When Image 4 Success introduced "line of sight" into the organisation, one of the first steps was to obtain testimonials from satisfied end users of their heart drugs. There was some life changing Storys! Consequently these testimonials were printed on large posters and displayed around the offices and production areas.

Literally overnight production had increased, quality had improved and overruns had decreased! individuals could now see the value of what they were doing.

Some major organisations that embrace this philosophy are Disney and Pepsi where all employees share a common goal. In the case of Disney it's "To keep the dream alive" and in Pepsi "To refresh the world" whether they are sweeping the streets, loading the trucks or sit at board level.

OK, to the average person all this may sound very clichéd! However everybody in these organisations are moving in the same direction, have the same goals and feel a strong sense of belonging and achievement.

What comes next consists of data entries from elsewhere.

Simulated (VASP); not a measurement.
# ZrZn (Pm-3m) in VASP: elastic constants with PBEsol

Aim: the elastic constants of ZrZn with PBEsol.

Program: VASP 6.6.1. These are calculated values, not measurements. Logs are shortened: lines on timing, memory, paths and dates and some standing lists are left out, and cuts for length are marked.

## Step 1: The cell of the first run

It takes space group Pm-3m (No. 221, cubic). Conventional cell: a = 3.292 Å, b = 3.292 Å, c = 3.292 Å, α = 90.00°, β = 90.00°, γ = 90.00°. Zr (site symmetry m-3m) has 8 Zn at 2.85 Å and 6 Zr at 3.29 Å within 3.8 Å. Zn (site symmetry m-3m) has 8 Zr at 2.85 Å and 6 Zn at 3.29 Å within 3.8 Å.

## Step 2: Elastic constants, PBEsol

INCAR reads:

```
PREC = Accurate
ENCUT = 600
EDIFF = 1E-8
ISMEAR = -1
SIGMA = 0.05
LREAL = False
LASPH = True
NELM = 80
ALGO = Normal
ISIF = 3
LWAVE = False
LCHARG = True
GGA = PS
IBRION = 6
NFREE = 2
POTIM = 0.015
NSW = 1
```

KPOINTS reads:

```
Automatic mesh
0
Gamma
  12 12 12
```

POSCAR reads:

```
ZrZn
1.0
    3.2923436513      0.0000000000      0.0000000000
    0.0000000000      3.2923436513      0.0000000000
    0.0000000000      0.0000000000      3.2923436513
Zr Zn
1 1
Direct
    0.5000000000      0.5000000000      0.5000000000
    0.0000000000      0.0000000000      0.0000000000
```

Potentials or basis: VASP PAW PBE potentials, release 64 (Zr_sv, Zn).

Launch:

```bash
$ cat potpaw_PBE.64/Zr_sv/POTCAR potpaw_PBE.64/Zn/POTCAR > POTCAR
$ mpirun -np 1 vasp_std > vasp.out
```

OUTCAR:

So do you have line of sight in your business?

10 simple questions to ask yourself

• Do you know your vision?
• Do your employees know and share your vision?
• Are your people clear about your business goals and objectives?
• Are your people clear about their own targets and key performance indicators?
• Do they understand functions of all other departments?
• Do they prioritise just around their own department or consider the business as a whole?
• Do they understand the impact of their actions on other parts of the business?
• Do your people know how the company is doing against its targets?
• Do you have regular meetings with your team?
• Are your employees just doing a job or are they are helping the business to succeed?

If you answer NO to any of these areas, you are potentially de-motivating your workforce and limiting your businesses success.

So how do you introduce a concept of ‘line of sight' into your business?

The first thing to do is to be very clear about your businesses goals and objectives. You need to identify measurable outcomes that will enable your business to achieve profitable growth. For example: to achieve a turnover of X, a profit margin of Y, to reduce costs by Z, to attain a 98% score on customer satisfaction surveys, etc.

Just saying "we want to be the first choice for our customers or increase our market share" is not enough. What does that mean to Harry in the post room or Mary in accounts? More importantly, how will you know when you have got there? And if it's not happening how will you identify why? Waiting until the end of your financial year to find out is to LATE. As the saying goes "what you can not measure you can not achieve"!

Once you have reached clarity in your goals and objectives you need to cascade it across different functions of your business, to the team leaders and finally to individuals within the teams. These goals and objectives can be communicated as key performance indicators (KPIs), included in job/role descriptions etc.

The next step is to ensure your employees know all departmental functions. You have to be able to demonstrate consistency of organisational, departmental and individual goals and objectives and how they fit into the wider picture. It can be challenging to ensure understanding of the organisational jigsaw. However this will enable them to make better decisions and prioritise around the company not just around themselves.

There may be some things you want to keep from your employees, but ask yourself a question WHY? Your people can be part of the solution! At "Image 4 Success" we believe that individuals respond positively to challenge and involvement thus gaining a sense of belonging. So go on give it a try!